The major event of last week was Ukrainian Prime Minister Victor Yushchenko's official visit to the United States, where he held meetings with US President Bill Clinton, Secretary of State Madeleine Albright, Vice President Al Gore and other high-ranking officials. It was a four-day trip to Washington, DC, which aimed to clarify, and maybe even solve, several very important problems between the US and Ukraine.

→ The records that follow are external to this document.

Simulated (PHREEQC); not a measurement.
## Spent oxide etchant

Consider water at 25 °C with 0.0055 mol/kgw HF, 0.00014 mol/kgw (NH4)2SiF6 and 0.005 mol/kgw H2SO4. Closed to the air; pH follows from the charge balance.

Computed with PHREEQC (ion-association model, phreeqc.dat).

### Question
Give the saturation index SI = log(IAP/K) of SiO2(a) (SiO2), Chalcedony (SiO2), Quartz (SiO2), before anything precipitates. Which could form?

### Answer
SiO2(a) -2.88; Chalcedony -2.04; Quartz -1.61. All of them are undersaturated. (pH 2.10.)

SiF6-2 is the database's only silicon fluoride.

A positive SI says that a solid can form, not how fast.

Talks between the two countries' leaders were mainly concentrated on three topics: the closing of the Chernobyl atomic power station, conducting economic reforms, and the protection of intellectual property. The Chernobyl power station is to be closed by the end of the year; however, Prime Minister Yushchenko tried to underline not only the importance of the station shutting down but also its security afterwards. Concerning the question of intellectual property, it was decided that Ukraine should introduce norms immediately, since the country is considered to be one of the biggest pirates of Western software and CDs. As Yushchenko stressed in an interview given to Ukrainian journalists, those questions would be discussed once again, during an official visit to Ukraine by Bill Clinton planned for 2 June.
Despite intense meetings with high-ranking American officials, the main goal of the governmental trip was for Yushchenko to negotiate with the leaders of the World Bank (WB) and the International Monetary Fund (IMF). Ukraine is now currently going through a complicated period in its relations with the two international creditors. Last September, the new loan program for Ukraine was frozen, due to doubts by the World Bank and IMF about the usage of credits by Ukraine.
An investigation and a preliminary audit of the foreign reserves of the National Bank of Ukraine launched earlier this year have found that reserves were overstated by USD 713 million between 1996 and 1998. Owing to this, Ukraine was able to receive a USD 200 million credit from the IMF, which it might not have got if it had not overstated its foreign reserves.
On 4 May, the first results of the audit were made public, confirming previous speculations. However, this audit did not find any evidence of the illegal usage of the funds by Ukrainian side. Such conclusions gave Yushchenko a new chance to make American officials and international financial authorities believe that mistakes in the calculations of Central Bank foreign reserves were not intentional. Once again, in an interview with CNN, Yushchenko presented Ukraine's interpretation of the problem, which came down to the differences between the accounting system used by the Bank in 1996 and 1997 and the new accounting practices of Ukraine.
Despite all of the serious and unpleasant issues raised by the American side during the official visit, Prime Minister Yushchenko told journalists at Boryspil airport upon his return to Urkaine that he was satisfied with the results of the trip.
More good news: travel regulations for foreign visitors are to be relaxed. Prime Minister Yushchenko signed a resolution on 5 May, before his trip to the USA. According to the new regulations, the government will abolish the necessity of getting an invitation letter before applying for a visa. This will come in effect for citizens of the European Union, the USA, Canada and Japan.
At present, Ukraine has visa-free travel agreements with practically all countries of the former Soviet Union and Eastern and Central Europe. At the same time, the Czech Republic and Slovakia will soon publish a list of countries with restricted travel possibilities. Earlier this year, both countries introduced laws making it necessary that Ukrainian citizens get visas before entering, starting June 2000. Ukraine has promised to reciprocate this gesture.
With the simplification of visa procedures, the Prime Minister hopes to introduce Western norms and standards for travel and communication. However, many other things have to be done before Ukraine can become, if not an equal partner, then at least a friendly place for foreign business and investments. The lack of such conditions in the country was highlighted by the Economist Intelligence Unit, a London-based organisation. In its annual report, it presented evaluations of business conditions in different countries. This year, research was conducted for 60 countries, using both economic and political criteria. Ukraine ranked at the bottom of the list, with Iran and Nigeria. Only Iraq ranked lower.